Platonic season two review: Seth Rogen and Rose Byrne stop at nothing to make you laugh – and it’s joyful TV

The Studio, Seth Rogen’s cosy Hollywood satire which dropped on Apple TV+ earlier this year, features a glut of industry figures cameoing as themselves: Martin Scorsese, Charlize Theron, Zac Efron, Ron Howard, Zoë Kravitz, Nicholas Stoller. Unless you also happen to work in the movie business, that last name probably won’t mean much: in the show Stoller is introduced as a reliable writer of kid-friendly fare – The Muppets, Captain Underpants – who can make a decent job of the IP-driven film (“the Kool-Aid movie”) that Rogen’s studio head, Matt Remick, has been forced to pursue.
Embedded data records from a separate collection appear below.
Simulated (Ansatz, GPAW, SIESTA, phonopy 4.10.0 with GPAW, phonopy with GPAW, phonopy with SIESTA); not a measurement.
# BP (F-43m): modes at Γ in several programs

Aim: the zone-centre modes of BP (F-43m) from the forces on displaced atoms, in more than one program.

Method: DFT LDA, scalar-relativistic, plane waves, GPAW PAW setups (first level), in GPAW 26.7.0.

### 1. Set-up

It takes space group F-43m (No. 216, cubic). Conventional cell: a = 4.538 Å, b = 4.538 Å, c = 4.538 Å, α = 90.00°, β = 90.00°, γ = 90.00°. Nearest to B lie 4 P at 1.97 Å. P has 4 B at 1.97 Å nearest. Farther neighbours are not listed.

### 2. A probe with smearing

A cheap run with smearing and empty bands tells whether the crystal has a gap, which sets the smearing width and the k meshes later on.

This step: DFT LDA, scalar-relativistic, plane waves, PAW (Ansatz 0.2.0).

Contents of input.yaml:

In real life, Stoller did indeed write those films. Yet he’s also a key figure in the later years of the Judd Apatow-abetted Frat Pack era, responsible for a number of box office hits including Sex Tape, Forgetting Sarah Marshall, Get Him to the Greek and Neighbors, which starred Rogen and Rose Byrne as a couple warring with the fraternity next door. Pairing lowbrow farce with zingy dialogue and hapless beta male protagonists, these were out-and-out comedies made at a time when the genre occupied a significant slice of the cinematic zeitgeist.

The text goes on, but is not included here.